At the very least, Crowell should take carries away from rising Junior Washaun Ealey during his freshman campaign, and has enough talent to overtake the starting position by the end of the season.
With the loss of Wide Receiver AJ Green, Aaron Murray and the Georgia offense will be looking to run the ball and rely on the short passing game to their tight ends and running backs.
In order to have success, they'll need Isaiah Crowell to be a versatile piece for them.
Jay Rome, TE
With the loss of top receiver AJ Green to the NFL draft, critics have wondered whether Quarterback Aaron Murray is destined to struggle, sophomore-slump style.
With the expected improvement of last year's big Tight End recruit Orson Charles, and the addition of ESPN's #1 Tight End Jay Rome (6-5, 255, 4.6 speed), the Bulldogs could make nightmare matchups and run a ball-control offense much like the New England Patriots did this past season with their Tight Ends Aaron Hernandez and Rob Gronkowski.
The biggest knock against Jay Rome is strength, which is something that is sure to improve once Georgia can get him in their weight training program.

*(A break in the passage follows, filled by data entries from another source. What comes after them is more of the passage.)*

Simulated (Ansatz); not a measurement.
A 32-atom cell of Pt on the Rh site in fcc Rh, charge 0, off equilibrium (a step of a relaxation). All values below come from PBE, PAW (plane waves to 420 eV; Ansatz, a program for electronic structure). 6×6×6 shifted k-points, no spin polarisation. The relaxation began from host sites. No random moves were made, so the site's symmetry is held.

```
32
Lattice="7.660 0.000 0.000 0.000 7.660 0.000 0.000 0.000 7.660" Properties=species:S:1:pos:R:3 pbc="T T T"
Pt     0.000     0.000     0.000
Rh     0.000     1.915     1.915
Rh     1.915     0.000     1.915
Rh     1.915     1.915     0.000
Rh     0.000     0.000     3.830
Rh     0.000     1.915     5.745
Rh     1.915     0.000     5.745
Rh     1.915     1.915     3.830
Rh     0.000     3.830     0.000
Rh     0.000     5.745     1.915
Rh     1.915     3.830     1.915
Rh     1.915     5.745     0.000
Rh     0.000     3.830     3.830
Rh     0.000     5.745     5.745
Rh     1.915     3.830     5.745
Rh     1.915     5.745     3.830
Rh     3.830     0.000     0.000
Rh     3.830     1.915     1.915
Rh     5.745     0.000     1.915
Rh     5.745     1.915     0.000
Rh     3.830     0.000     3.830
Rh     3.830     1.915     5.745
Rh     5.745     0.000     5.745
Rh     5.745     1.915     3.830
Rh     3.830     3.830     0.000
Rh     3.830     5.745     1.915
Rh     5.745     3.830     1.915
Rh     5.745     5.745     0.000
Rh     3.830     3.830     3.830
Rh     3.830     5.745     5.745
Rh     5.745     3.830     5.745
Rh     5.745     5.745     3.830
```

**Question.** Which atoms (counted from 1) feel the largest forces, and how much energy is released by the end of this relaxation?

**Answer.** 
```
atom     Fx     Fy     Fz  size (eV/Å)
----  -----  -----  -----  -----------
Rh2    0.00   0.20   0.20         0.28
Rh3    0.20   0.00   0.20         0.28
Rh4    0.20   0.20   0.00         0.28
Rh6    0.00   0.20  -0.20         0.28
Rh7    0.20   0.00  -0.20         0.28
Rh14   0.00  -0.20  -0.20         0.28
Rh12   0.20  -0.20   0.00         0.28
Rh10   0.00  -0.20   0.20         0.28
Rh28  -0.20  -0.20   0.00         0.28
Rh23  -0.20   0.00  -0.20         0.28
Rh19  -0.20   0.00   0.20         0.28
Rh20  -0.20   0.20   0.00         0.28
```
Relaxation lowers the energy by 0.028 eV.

Rome is an exceptional student, and an enormous athlete who, due to his size and speed, is very dangerous in the open field. If his run blocking improves over time, Jay Rome may turn out to be a more complete prospect than Orson Charles.
Malcolm Mitchell, WR/CB
Malcolm Mitchell is a play-maker. He possesses Blue-Chip speed and has the ability to play on either side of the ball.
Many scouts feel that with his ability to burst off the line of scrimmage, run smooth routes, and catch tough passes with his long-arms, Mitchell is better suited to playing Wide Receiver at the next level.
At 6-1, 190, Mitchell is still very thin, and weak. He has difficulty jamming opposing receivers at the line of scrimmage, and he isn't a particularly big hitter.
Whether he ends up on offense or defense, Mitchell is sure to see time returning both kicks and punts; a skill that may take him to the NFL, like Devin Hester, regardless of his offensive or defensive productivity.
Christian LeMay, QB
Had he not been suspended for his entire senior season due to an undisclosed violation of school rules, Christian LeMay would likely be a five star Quarterback across every scouting service.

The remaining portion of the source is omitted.